Accepted Paper

Sela Parv: Conservation as revival, through seeds of resistance  
Akshay Chettri Shruthi Jagadeesh

Presentation short abstract

This paper discusses the Sela Parv, a tree-planting festival celebrated by Van Gujjar pastoralists in India. It is a tradition that carries cultural and ecological significance while also challenging colonial conservation models that have actively dispossessed them, serving as forms of resistance.

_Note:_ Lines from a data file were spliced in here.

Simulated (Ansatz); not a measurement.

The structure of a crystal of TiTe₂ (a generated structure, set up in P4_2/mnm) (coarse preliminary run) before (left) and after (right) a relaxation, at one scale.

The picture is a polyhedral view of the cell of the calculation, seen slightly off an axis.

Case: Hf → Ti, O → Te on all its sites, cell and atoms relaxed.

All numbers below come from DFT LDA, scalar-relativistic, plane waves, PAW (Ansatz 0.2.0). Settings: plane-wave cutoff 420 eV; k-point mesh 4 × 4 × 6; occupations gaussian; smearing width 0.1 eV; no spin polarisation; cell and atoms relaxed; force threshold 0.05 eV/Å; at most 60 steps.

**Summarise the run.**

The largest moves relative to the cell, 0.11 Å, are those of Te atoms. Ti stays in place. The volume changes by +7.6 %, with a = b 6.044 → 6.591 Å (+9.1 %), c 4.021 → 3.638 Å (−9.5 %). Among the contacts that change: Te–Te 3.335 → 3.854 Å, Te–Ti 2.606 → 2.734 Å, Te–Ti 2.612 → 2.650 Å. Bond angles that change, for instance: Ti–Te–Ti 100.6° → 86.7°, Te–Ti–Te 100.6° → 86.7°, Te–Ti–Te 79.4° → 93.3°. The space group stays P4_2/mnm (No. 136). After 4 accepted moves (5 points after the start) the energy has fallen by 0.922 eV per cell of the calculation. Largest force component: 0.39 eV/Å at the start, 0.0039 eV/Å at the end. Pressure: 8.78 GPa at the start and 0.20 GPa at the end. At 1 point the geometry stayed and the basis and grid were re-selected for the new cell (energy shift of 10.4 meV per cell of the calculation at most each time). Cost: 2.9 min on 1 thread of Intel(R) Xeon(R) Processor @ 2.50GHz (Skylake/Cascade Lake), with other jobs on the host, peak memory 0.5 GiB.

Presentation long abstract

Every year at the end of July, in the forests of Uttarakhand, Van Gujjar pastoralists gather to celebrate Sela Parv, their traditional tree planting festival. Men, women, children, and youth participate in planting native trees, singing ‘Bainths’, sharing food, and engaging in dialogue with allies, researchers, and state officials, including the forest department and the local judiciary. Rooted in their cultural practice of “Needhi Pratha,” which supports tree diversity along their migratory routes and ensures fodder for their buffaloes, the once-forgotten ten-day festival was revived by the Van Gujjar Tribal Yuva Sangathan, a youth-led collective of and for the community. The Sela Parv serves as an opportunity for the community to ensure the revival and continuity of traditional management practices, and to legitimise their presence and role in the forest to a conservation apparatus that has marginalized and criminalized them for decades. A caring yet assertive articulation of resistance to exclusionary, colonial models of conservation, the Sela Parv approaches conservation through a symbiotic lens, viewing the community as active participants rather than destructive interlopers. It speaks of a story of revival and resilience, of inclusion and celebration. Drawing on Indigenous political ecology and scholarship that speaks to anti-colonial ways of knowing and caring for the land, this paper argues that the Sela Parv is an embodiment of ‘radical resurgence’, and provides insight into what doing conservation otherwise could look like.

Panel P070
Conservation and Relational Ecology: building a renewed conservation science and practice.